January 29th, 2019 by Steff Green 4 minute read

The thrill of a new client approaching your company never wears off. It's amazing to know that your skills and reputation has preceded you, and you’re in demand. They need a job done – you’re qualified to do it, so things should be simple from here, right?

Not necessarily. There are times when you need to turn down a client. This will usually be a new client you haven’t worked with before, but sometimes it may be a long-standing client.

Saying no to a client can be scary. In business, it can feel as though we’re crazy to turn down paid work because there’s no guarantee more will be there tomorrow. From the client’s point-of-view, they already see you as the ideal match, so they aren’t anticipating a rejection. Some clients take this as a personal rejection. If you do your job right and let them down gently and politely, you can keep your dignity and reputation intact, and perhaps have to option to reinvigorate the relationship in the future.

Why turn down a client?

Just because a client contacts you with a job, doesn't mean you'll be taking it. There are many reasons you might decide to turn down a potential client.

Perhaps you've worked with them before and found the relationship difficult. Maybe the work itself doesn't match your company objectives or strengths. It could be that the client's company doesn't align with your values or that your schedule is simply too full.
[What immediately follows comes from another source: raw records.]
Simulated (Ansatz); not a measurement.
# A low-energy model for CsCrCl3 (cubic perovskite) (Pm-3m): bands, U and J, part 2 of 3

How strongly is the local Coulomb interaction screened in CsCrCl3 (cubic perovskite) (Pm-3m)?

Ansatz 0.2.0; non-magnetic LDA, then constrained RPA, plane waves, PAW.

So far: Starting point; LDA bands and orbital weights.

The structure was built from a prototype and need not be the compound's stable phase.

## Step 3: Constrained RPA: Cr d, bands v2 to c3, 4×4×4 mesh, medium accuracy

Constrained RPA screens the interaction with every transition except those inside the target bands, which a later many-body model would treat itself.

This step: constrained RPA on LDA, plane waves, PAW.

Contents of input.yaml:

Get more perspective on Noobpreneur, where a group of Young Entrepreneur Council members discuss reasons they say no to clients or jobs.

Naomi Dunford of Ittybiz explains that you might need a different approach depending if your client is new to you or if they’re someone you know and like. She explains that saying no to a client you already know is much harder, because you’re more afraid of disappointing or offending them.

Remember that turning down a client is a business decision, so treat it as such. Don't allow fear or guilt to influence your decision – you'll regret it later.

How to turn down a referral

If the client is a referral, you’re still not under any obligation to take on their work. Send a polite “thanks but not thanks” email to the inquiring client, then forwarding your response with a brief explanation to your referrer. This helps stop any future drama, and also teaches your referrer how to find more suitable clients.

How to turn down a client with grace

Most business coaches recommend some kind of email template you can fire up when you need to reject work. We believe this is an excellent idea, with the following considerations:

Return the message in the format it was received. If the potential client emailed through a request, or the majority of your communication has been by email, you can get away with sending an email if you prefer. However, if you've spent time with the client in person or on the phone, then you should have a real conversation with them. Otherwise, an email will look as though you have something to hide.

Give the client an answer as soon as possible. On the Work At Home Woman site, Holly Reisem Hanna explains how as business owners we tend to drag our feet on delivering bad news. You're more likely to salvage a business relationship if you give an answer as quickly as possible.

Thank the client. Even if you have no interest any future project, thank the client for their consideration. This is polite and starts the conversation off on a good note.Starting off

Give a reason, but don't go into detail. Justifications and excuses make you look as though you're not telling the whole truth. State your point concisely and professionally. Be clear, and leave no room for interpretation. If the client asks for more information, you can give more detail, but remember to be polite.

Suggest an alternative. If possible, have another company prepared who might be a better fit for the project. This finishes the exchange on a positive note and shows the client you're still trying to help them. Plus, as a bonus, you can refer work to someone else in your industry and build a positive relationship.

Keep your opinions to yourself. You've acted professionally and offered a simple explanation. You've even suggested a place where the client can get the help they need. You've done your job, and how the client chooses to react is on them. 99% of the time, clients will accept your answer and continue to look for a company they can work with. However, occasionally, a person will take your refusal as a personal rejection of them. They may get vocal in your office or on social media.

No matter what they say or how they attack you, retain your professional dignity and refuse to engage. Trust that your audience will be able to see what really happened from context.

Reassess how you obtain new leads. If you frequently have to disappoint potential clients by letting them down, then you might need to consider that you're attracting the wrong type of leads. Assess your lead generation tactics and content, as well as the way initial communications are conducted, and figure out if you can better qualify clients before they express interest, so you don't have to reject them.

A simple “thanks but no thanks” template

Use a template like this when you need to turn down a client:

Hi {name},

Thanks so much for getting in contact about your project. We appreciate you offering us the chance to work with you on this.

However, at this time we’re unable to proceed as your supplier. Unfortunately, this project isn’t a good fit for our team at this time [insert similar explanation, as the situation demands].

Damon over at 123 Accounting deals with other businesses similar to yours, so he might be a better fit. You can contact him at www.123accounting.com – feel free to let him know I referred you. [If your rejection is simply a matter of ‘we’re snowed under right now’, then in this paragraph you could suggest a month they could return to ask about the project again if they felt like it.]

I wish you all the best of luck with your project. Thanks again for considering us.

Yours Sincerely,


Turning down a client can seem like a difficult task, but it doesn’t have to be. Keeping it simple and professional should avoid misunderstanding and keep the door open to future collaboration.

Have you ever had to let down a client? How did you do it politely and tactfully?